Abstract PDF Upgrade to Chat

Citations (2)

View on Semantic Scholar

Summary

The paper introduces a novel mixture of noise levels that enables task-agnostic training for robust, multimodal audiovisual synthesis.
It leverages vectorized noise scheduling within a transformer backbone to efficiently capture temporal dependencies and cross-modal interactions.
Experiments demonstrate significant improvements in audiovisual coherence and synthesis quality across diverse datasets and generative tasks.

A Versatile Diffusion Transformer with Mixture of Noise Levels for Audiovisual Generation

Introduction

This paper presents a general-purpose framework for audiovisual sequence generation based on diffusion models, entitled the Audiovisual Diffusion Transformer (AVDiT) with Mixture of Noise Levels (MoNL) (2405.13762). The approach introduces a novel, modality- and temporally-variant noise scheduling technique for training a single model across a diverse set of conditional distributions in the joint audio-video latent space. Unlike prior methods that require task-specific models or rely on inference-time tricks for conditional sampling, the MoNL paradigm enables task-agnostic training and efficient inference for arbitrary conditional and joint generation modes, including cross-modal audio-to-video (A2V), video-to-audio (V2A), multimodal interpolation, and joint unconditional sampling.

Model Architecture and Training Paradigm

The core innovation is to parameterize diffusion timesteps as a vector rather than a scalar, enabling noise to be injected at different intensities for each time-segment and each modality within the input sequence. This mixture of noise levels facilitates the learning of arbitrary conditionals, as different substructures of the input (across time or between modalities) can remain clean or be noised per training instance. During training, different "timestep assignment strategies" (vanilla, per-modality, per-time, per-modality-per-time) are randomly sampled, thus exposing the model to all possible partial conditioning regimes.

To address the generative and computational complexity of high-dimensional audiovisual signals, AVDiT operates in a compressed latent space. Video data is encoded by MAGVIT-v2 and audio by SoundStream, producing temporally aligned, low-dimensional continuous representations. The network backbone is a transformer that jointly predicts noise over this multimodal latent sequence. Transformer-based parameterizations are adopted due to their ability to capture both short- and long-range dependencies and complex cross-modal interactions.

Figure 1: The AV-Diffusion Transformer, with Mixture of Noise Levels, enables a single model to handle a wide array of cross-modal and multimodal generation tasks.

Figure 2: Training schematic illustrating how variable noise levels are applied per time-segment and per modality, creating diverse mixtures of noise across audiovisual inputs.

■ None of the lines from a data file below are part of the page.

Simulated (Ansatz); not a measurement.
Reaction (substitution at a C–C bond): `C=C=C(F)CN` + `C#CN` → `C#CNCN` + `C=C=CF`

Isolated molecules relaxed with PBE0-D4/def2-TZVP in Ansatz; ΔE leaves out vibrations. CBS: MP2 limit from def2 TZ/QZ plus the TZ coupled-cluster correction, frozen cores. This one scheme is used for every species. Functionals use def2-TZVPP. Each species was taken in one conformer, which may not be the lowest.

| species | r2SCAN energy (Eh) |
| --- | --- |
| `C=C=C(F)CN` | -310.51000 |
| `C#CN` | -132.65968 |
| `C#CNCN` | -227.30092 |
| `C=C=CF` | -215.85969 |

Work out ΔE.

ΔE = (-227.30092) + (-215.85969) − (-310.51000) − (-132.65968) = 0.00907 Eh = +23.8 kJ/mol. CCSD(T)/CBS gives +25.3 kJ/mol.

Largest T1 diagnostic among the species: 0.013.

Conditional Sampling and Task Flexibility

The vectorized noise schedule enables natural support for conditional or joint inference without the need for bespoke sampling adjustments. At inference time, different conditioning configurations are realized by injecting noise into the desired modalities/time-segments and keeping others at zero noise (i.e., observed/clean). For example, in A2V generation, video segments are noised with a normal diffusion process while audio segments are kept fixed. This approach is extendable to multimodal interpolation or partial conditioning, enabling highly granular generation scenarios spanning both modalities and temporal partitions.

Figure 3: Comparison of conditional AV-continuation for MM-Diffusion (left) and AVDiT (right); AVDiT exhibits superior temporal consistency and cross-modal coherence.

Experimental Results

Comprehensive experiments spanning large-scale (Monologues: 19.1M AV samples), human-centric (AIST++), and landscape (natural scene) datasets demonstrate the versatility and efficacy of MoNL-trained AVDiT. Across tasks—joint, A2V, V2A, inpainting, and AV continuation—the proposed method exhibits:

Statistically significant improvements in Fréchet Video Distance (FVD) and Fréchet Audio Distance (FAD) against vanilla joint diffusion, per-modality models, task-specific conditional models, and the prior state-of-the-art MM-Diffusion baseline based on a coupled UNet.
For AV-continuation and inpainting (multimodal interpolation), only the MoNL-based approach achieves consistently low FAD/FVD, with models trained using fixed-noise (vanilla) or per-modality schedules showing high temporal or perceptual degradation.
Human studies reveal strong subjective preferences for MoNL samples in terms of audiovisual alignment and subject consistency, especially for tasks requiring long-range temporal dependency (e.g., video continuation, maintaining speaker identity during speech/video synthesis).
Notably, on certain cross-modal tasks the per-modality scheme performs well, yet cannot capture complex temporal dependencies required for inpainting or unconstrained continuation.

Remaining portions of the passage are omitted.